Tuesday, April 19, 2011

Steampunk science fiction

    Although no one’s left any comments yet, it seems some people are at least looking at this blog, so it’s probably time I fulfilled my promise to write about “steampunk.”
     Steampunk is fashion, role-playing and a literary sub-genre. In a sense it goes back to Jules Verne and H.G. Wells, although in modern times it was named and developed by a few science fiction and fantasy writers (James Blaylock, Tim Powers and K.W. Jeter) who enjoyed setting their fiction in the past, specifically Victorian-era England rather than the future.
     The name was coined as a backward construction from “cyberpunk,” another sub-genre of science fiction set in a mostly dystopian, urban and high-tech future, epitomized by William Gibson’s “Neuromancer” and the Shaper/Mechanist stories of Bruce Sterling.
     Steampunk stories were set in the past, but with modern or even futuristic inventions and technology, with the difference that they were (often) steam-powered.

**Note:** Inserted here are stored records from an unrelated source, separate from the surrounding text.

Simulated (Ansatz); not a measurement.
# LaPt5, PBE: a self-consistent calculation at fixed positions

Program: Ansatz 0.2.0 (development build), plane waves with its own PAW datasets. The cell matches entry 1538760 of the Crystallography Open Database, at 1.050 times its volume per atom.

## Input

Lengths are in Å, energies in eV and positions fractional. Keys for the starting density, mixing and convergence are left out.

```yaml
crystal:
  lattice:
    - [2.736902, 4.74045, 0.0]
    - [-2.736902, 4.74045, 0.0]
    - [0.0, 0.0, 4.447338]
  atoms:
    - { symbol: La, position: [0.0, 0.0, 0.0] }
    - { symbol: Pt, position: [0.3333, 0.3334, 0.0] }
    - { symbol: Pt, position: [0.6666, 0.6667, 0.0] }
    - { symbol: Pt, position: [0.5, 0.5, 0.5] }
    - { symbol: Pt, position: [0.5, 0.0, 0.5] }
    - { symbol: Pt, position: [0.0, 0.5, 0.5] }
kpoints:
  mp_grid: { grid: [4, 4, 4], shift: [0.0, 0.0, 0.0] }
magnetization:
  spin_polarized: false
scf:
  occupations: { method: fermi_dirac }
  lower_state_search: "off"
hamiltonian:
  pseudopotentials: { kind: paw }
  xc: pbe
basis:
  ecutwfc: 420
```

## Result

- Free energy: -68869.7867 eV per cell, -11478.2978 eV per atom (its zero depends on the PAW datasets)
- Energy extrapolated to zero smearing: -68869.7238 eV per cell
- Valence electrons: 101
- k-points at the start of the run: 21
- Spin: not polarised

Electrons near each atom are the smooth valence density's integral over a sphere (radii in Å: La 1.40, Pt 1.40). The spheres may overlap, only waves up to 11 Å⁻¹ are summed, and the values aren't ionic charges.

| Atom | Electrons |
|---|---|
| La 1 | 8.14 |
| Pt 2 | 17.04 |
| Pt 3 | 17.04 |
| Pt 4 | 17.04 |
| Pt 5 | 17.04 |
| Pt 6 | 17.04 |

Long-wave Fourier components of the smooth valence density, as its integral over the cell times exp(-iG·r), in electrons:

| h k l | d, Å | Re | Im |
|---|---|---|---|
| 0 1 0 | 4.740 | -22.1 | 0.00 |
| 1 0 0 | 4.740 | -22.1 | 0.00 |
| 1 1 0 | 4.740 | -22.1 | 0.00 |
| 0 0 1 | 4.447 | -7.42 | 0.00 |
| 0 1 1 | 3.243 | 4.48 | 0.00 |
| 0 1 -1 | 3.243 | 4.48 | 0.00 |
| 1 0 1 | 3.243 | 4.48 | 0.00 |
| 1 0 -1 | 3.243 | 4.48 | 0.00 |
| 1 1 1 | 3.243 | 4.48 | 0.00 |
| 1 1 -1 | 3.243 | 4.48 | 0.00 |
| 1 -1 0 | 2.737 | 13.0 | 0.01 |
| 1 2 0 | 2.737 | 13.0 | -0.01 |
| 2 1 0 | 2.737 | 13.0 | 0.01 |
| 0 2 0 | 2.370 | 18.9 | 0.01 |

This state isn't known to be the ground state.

     Curiously, the steampunk novel that made the biggest splash at the time was “The Difference Engine,” co-written by Gibson and Sterling, with a more rigorous sense of scientific extrapolation than was to be found in the founding fathers’ work. Specifically it speculated on what would happen if Babbage’s steam-powered proto-computer “difference engine” had been built.
     Despite its impact (or maybe because of it), “The Difference Engine” seemed to kill steampunk. Maybe it was so serious it took the fun out of the game.
     I hadn’t heard much about steampunk for years until April 2009 when I stumbled across “Extraordinary Engines: The Definitive Steampunk Anthology,” edited by Nick Gevers (Solaris). Although I wondered in what sense it was “definitive” – to my mind, that would mean it covered genre from beginning to end, and this was an original anthology I was curious, bought it and fell in love with steampunk again. Shortly thereafter, I saw another anthology called simply “Steampunk,” edited by Ann and Jeff Vandermeer (Tachyon), that I felt more fully justified the description “definitive,” and bought that one too.
     Now that I was looking for steampunk, I saw new titles everywhere, and not just the science fiction aisle. There are books on making your own steampunk jewelry and costumes. Magazine fashion spreads use the tropes and imagery of steampunk. 
     Last fall, Off the Beaten Path, a bookstore/café specializing in steampunk, opened at 23023 Orchard Lake Road in Farmington  (www.otbp-bookstore.com or 248-987-2934). 
     Among my favorite recent steampunk books are “Steampunk’d” by Jean Rabe (another original anthology), “The Strange Affair of Spring-Heeled Jack” by Mark Hodder (an alternate history featuring explorer and adventurer Sir Richard Francis Burton and the poet Algernon Swinburne) and “Soulless” by Gail Carriger (the first volume of her "Parasol Protectorate" series). The latter title, like too many recent steampunk, features fantasy and the supernatural as well as technology – here vampires, werewolves and ghosts but Carriger does it better and with great fun.